By Chris Nashawaty
Updated August 09, 2000 at 04:00 AM EDT

Frank Abagnale was a maestro of the flim-flam trade and author of the 1980 memoir Catch Me if You Can — about his lifetime of astonishing schemes, rackets, and quick escapes — that’s just been ushered back into print by some sharp editor hip to the fact that folks gobble up true-crime yarns like salted peanuts. Some of those ravenous fans reside in Hollywood. Like Ben MacIntyre’s ”The Napoleon of Crime,” a brilliant 1997 swindler saga, ”Catch Me if You Can” has been optioned for the movies (it’s currently in development at DreamWorks, with Leonardo DiCaprio rumored to star).

Raised in Bronxville, N.Y., Abagnale was a prodigious liar from the get-go. At age 15, he pulled his first scam on his own father by racking up $3,400 in phony charges on the poor sap’s Mobil card, persuading a willing string of gas-station attendants to bill him for fake repairs in exchange for cash. From that moment, Abagnale was hooked on the rush of the grift. At the outset of his confessional, the boast-prone Abagnale writes: ”Modesty is not one of my virtues.” Then again, he adds, ”Virtue was not one of my virtues.”

After that, Abagnale dropped out of high school and hightailed it to New York City, where he kicked off the ruse that became his calling card in one guise or another for the next decade — he pretended to be a pilot for Pan Am. He charmed his way into getting a Pan Am uniform, quizzed pilots for info and airline slang, and forged documents to back up his new identity.

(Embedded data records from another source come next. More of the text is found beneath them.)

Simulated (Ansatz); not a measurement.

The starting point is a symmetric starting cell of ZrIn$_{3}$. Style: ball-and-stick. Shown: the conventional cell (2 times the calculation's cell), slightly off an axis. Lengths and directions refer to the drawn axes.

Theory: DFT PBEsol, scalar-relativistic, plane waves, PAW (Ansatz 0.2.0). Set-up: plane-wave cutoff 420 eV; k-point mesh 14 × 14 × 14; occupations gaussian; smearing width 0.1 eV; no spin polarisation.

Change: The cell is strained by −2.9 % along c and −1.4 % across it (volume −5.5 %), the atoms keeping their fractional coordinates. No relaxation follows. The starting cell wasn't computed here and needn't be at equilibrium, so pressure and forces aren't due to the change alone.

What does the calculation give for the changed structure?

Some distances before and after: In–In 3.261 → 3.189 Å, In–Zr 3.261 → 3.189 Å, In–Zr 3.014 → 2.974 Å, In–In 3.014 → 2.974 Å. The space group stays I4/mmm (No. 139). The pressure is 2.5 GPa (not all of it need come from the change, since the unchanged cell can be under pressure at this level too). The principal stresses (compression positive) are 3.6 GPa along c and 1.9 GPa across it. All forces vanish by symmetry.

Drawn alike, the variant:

As ”Frank Williams: Pilot,” Abagnale never actually intended to get behind the stick of a plane. He simply used his new identity to help him pass phony checks in the hotels pilots frequented, although once, while he was hitching a free ride on another airline, the aircraft’s pilot offered him the controls. Not one to decline a challenge, Abagnale accepted, putting his faith — and that of his clueless passengers — in the autopilot switch.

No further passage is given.